Sunday, July 10, 2011

The Shallows: What the Internet is Doing to Our Brains

Book: The Shallows: What the Internet is Doing to Our Brains
Author: Nicholas Carr
Edition: Hardback
Read: June 2011
256 pages
Rated: 4 1/2 out of 5


You read each book with a certain amount of prejudice going into it. There is the anticipation of learning something new, of being excited or challenges, or even confirmations, to your existing ideas. With Carr, it was a mixture. A few years back he wrote a book saying that information technology departments will become obsolete—if that comes, it will be over a decade away and more likely be trans-formative than revolution.

But what drew me to the book was an Atlantic Monthly article called, Is Google Making Me Stupid? This was the forerunner to The Shallows. Carr starts with how his ability to do deep thinking is deteriorating. He traces this with three threads: how our brains function, how various technology innovations affect our thinking and how the Internet works.

Synopsis:
As we have gone from oral to writing to the printing press to newspapers, each has made a difference in how we process our information. With each advance, we have generally advanced our ways of thinking. With writing, we can develop thoughts; with the printing press, we are able to distributed our thinking—and make it widely knows. But we also lost the need to keep thoughts in memory; we lost the personal connections.

Carr talks extensively about how the brain functions. He emphasizes how dynamically the connections are made and easy the brain re-connects itself. Also, how the brain stores and processes what comes to it. As situations occurs, the brain either makes new connections or-and strengthens old ones. This is the crux of Carr's concern. What types of are being made and is it good for us—good for us in that we can be broader and deeper?
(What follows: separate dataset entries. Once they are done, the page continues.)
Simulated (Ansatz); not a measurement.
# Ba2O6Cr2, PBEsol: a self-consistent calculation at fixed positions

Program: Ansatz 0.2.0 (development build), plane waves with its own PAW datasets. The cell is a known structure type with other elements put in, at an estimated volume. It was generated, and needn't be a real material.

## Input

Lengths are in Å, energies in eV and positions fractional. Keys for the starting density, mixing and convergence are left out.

This brings us to the third thread. The Internet, and Google is the representative here, thrives not so much on content, but on how quickly we can jump from place to place to place. The hyper-linking of pages leads us not to assimilate a page as a whole, but to jump and be sure to do it soon. This jumping is not from point to point to point, but from document to document to document. This leads not to understanding and comprehension, and not even to breadth of subject matter, but to a disjointed view of the material.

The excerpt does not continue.